Eskom's challenge in the short term was to stay below its revenue and survive, chief executive Jacob Maroga said in an interview yesterday.

"First, we must recognise that all our major customers have been impacted by the global economic slowdown, so revenue is under stress, our customers are under stress and our tariffs were already not where we wanted them to be before the falling off in demand," said Maroga.

Eskom had to finely balance trimming its costs, in particular the cost of buying and transporting coal and holding it in stockpiles, against securing supply for power plants to avoid load shedding, he said.

The utility was reviewing and adjusting where necessary all of its costs and spending for immediate-term and longer-term plans, Maroga said.

"Costs are fairly static for us. The issue is how we can meet this challenge and fit our costs to our revenue, now and further ahead."

Last year, the government pledged to give Eskom R60 billion over three years to help meet unexpected costs such as the high price of coal.

"Projects we are already committed to - by which I mean we have signed contracts and there are supplying mines already being developed or expanded - we will prioritise funding for these.

"Other projects which are planned but not committed are under review. We haven't made announcements on these, with the exception of the proposed nuclear plant, because no decisions have been taken yet," he said.

Eskom will very soon be applying for next year's tariff increase, as an appropriate hike is needed so expansion can take place.


Maroga said: "Eskom's planned capex [capital expenditure] will have a huge positive impact on the future of economic growth. The consequences of the capex not happening as planned should also be understood.

"We expect a tariff decision will be made on a country basis: what's needed for the country's growth as a whole."

The fall in power consumption had hit Eskom's revenues but had also given the utility a little breathing space, because it had reduced the pressure of demand, Maroga said.
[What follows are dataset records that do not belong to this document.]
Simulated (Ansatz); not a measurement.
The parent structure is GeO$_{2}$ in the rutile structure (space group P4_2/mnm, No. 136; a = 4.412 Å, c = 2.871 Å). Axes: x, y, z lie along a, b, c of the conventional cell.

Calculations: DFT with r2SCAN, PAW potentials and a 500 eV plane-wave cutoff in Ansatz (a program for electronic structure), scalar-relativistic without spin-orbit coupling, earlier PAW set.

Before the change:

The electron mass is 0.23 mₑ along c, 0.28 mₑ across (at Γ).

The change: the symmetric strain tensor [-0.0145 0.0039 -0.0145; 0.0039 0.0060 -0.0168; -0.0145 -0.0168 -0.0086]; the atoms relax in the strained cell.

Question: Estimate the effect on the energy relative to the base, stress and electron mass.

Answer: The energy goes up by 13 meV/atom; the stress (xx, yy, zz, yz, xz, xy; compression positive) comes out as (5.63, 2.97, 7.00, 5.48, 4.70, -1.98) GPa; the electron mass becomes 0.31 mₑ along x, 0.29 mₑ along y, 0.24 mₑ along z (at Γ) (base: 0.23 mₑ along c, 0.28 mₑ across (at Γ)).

This fall in demand had removed the urgent need Eskom faced last January to buy short-term coal at much higher prices than under longer-term contracts. The utility is still trying to cut the cost of coal and is no longer signing contracts of less than two years, as it did last year.

The shortest contracts are five to eight years and the ideal is closer to 10 years.

"We have certainly not cancelled any coal supply contracts. We need always to optimise the price of the coal we buy, as it is a big cost element," Maroga said.

The money-saving drive extended to the potential disposal of any lingering non-core Eskom assets.

Eskom has made no decision yet on what to do with its most obvious non-core asset - its 3 million tons-a-year export share of the South Dunes coal terminal at Richards Bay.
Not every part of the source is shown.